Talking to Strangers: What We Should Know about the People We Don't Know by Malcolm Gladwell, September 10, 2019, Allen Lane. Personal copy.
INTRODUCTION"Step out of the car!"
In July 2015 a young African American woman named Sandra Bland drove from her hometown of Chicago to a little town an hour west of Houston, Texas. She was interviewing for a job at Prairie View A&M University, the school she had graduated from a few years before. She was tall and striking with a personality to match....
The chapter goes on to describe the verbal exchange between Sandra and a Texas police officer who had pulled her over for failing to signal a lane change. The end result is that upstanding, educated, and blameless Sandra was arrested, handcuffed and thrown into jail. Three days later, she took her own life in prison.
And so begins this book, Talking to Strangers, by Malcolm Gladwell, on strangers meeting and the misunderstandings and false assumptions that can sometimes result in tragic outcomes.
Misreading strangers can lead to a guilty Bernie Madoff being trusted by duped investors, to an innocent Amanda Knox being incarcerated for years and tried for a crime for which she was later exonerated. Spies high up in government have been misread by the CIA and trusted with secrets the spies regularly leaked to a foreign power. And it goes on...
A fascinating book that I read cover to cover in just a few days, intrigued by the facts the author presented to make his case. People are not as transparent as they may seem to us. They may be something completely different.
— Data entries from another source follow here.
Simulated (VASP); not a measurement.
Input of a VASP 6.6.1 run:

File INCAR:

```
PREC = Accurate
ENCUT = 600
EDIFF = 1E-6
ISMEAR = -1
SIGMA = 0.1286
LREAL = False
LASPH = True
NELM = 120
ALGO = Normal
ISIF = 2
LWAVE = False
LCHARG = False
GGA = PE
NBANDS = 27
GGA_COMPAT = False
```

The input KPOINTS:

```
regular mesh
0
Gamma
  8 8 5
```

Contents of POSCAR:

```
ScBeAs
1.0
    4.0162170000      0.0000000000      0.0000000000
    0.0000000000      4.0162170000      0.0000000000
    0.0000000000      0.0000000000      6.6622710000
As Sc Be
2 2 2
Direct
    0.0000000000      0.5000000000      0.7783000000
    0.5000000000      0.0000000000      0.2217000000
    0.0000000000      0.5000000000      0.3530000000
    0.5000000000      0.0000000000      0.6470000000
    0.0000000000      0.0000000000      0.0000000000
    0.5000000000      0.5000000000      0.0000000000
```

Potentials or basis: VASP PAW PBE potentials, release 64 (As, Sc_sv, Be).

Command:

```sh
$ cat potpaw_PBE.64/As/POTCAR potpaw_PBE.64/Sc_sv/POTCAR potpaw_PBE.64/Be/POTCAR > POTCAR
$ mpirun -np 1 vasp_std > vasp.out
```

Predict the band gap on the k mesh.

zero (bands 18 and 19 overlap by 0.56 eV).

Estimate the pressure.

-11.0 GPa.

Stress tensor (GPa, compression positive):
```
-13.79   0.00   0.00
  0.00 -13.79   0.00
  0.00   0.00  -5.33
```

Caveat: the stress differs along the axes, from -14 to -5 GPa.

Most people will give suspicious people the benefit of the doubt, which is good for society to run smoothly, in general, but which can be disastrous when their judgment is wrong. This is part of Gladwell's conclusions on this topic, and just a part of what the book has to say about how we interact with and interpret the actions and behavior of a variety of strangers.
Page 57:
The next three chapters of Talking to Strangers are devoted to the ideas of a psychologist named Tim Levine, who has thought as much about the problem of why we are deceived by strangers as anyone in social science....
The book is persuasive, well researched, and thought-provoking. It will make you think twice or three times about the validity of your initial reaction to a stranger, positive or negative, whoever they may be.